This particular project had an ever-evolving brief. At first, the clients, a textile designer and a digital designer, approached London-based design practice DGN Studio to open and extend the ground floor of their cosy Hackney home. However, this quickly grew to encompass a comprehensive refurbishment of the upper floor and a refreshment of the outdoor area.
With an extensive knowledge of interior design and an enviable collection of mid-century furniture, the owners were heavily involved in the design of Magpie House, resulting in a home that is a genuine expression of them. “DGN Studio were very responsive to our brief, which evolved continually. We had worked with Daniel on a previous project, and it was wonderful to have a trusted and talented architect at the helm,” one of the clients says.
The cosy yet functional kitchen is characterised by stainless steel and European ash. Overhead glazing ensures the space receives ample natural light.
The kitchen design responds to the clients’ existingGaggenau oven and stovetop.
Integrated shelving ensures plenty of storage space.
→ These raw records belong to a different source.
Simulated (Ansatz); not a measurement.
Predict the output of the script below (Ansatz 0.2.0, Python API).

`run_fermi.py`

Prioritising openness and lightness, DGN Studio redesigned the ground floor to be more cohesive to living, dining and cooking. To establish a continuity between the old and the new, the studio treated reclaimed London stock bricks with mineral paint for the interior walls, which create a warm and inviting atmosphere when illuminated by the overhead glazing light.
The heart of the home, the C-shaped kitchen, is designed with function in mind, offering ample storage and bench space while employing hard-wearing materials such as stainless steel for both the countertops and splashbacks. Like the rest of the home, the kitchen design responds to the client’s existing pieces, including the Gaggenau oven and stovetop.
The studio have taken a flexible approach to the upper floor, reconfiguring it to accommodate two bedrooms and a shared bathroom in place of the previous three-bedroom layout. The new bathroom is housed behind an oak-framed, reeded-glass screen, allowing light to permeate the neighbouring sitting area.
The window seat in the dining space offers seamless indoor-outdoor flow.
Reclaimed London stock bricks add a warm and inviting feeling to the new extension.
Connection to the garden was central to the brief, which DGN Studio have achieved by placing a window seat at the north end of the ground floor, the glazed panels of which can be opened fully to create seamless indoor-outdoor flow. The rear facade is marked by expressive galvanised steel and dark-stained timber, chosen to neatly tie in with the existing garden room on the other side of the courtyard. The elevated courtyard is designed to be low maintenance in its materiality, featuring gravel overlaid with reclaimed steel mesh panels.
Reflecting on the project, DGN Studio director Daniel Goodcare says, “Magpie House was conceived as a personal museum for our clients’ incredible mid-century furniture and artworks collection. We focused on creating spaces of architectural integrity, allowing our work to become a backdrop for the many materials, fittings, and fixtures they brought to the home.”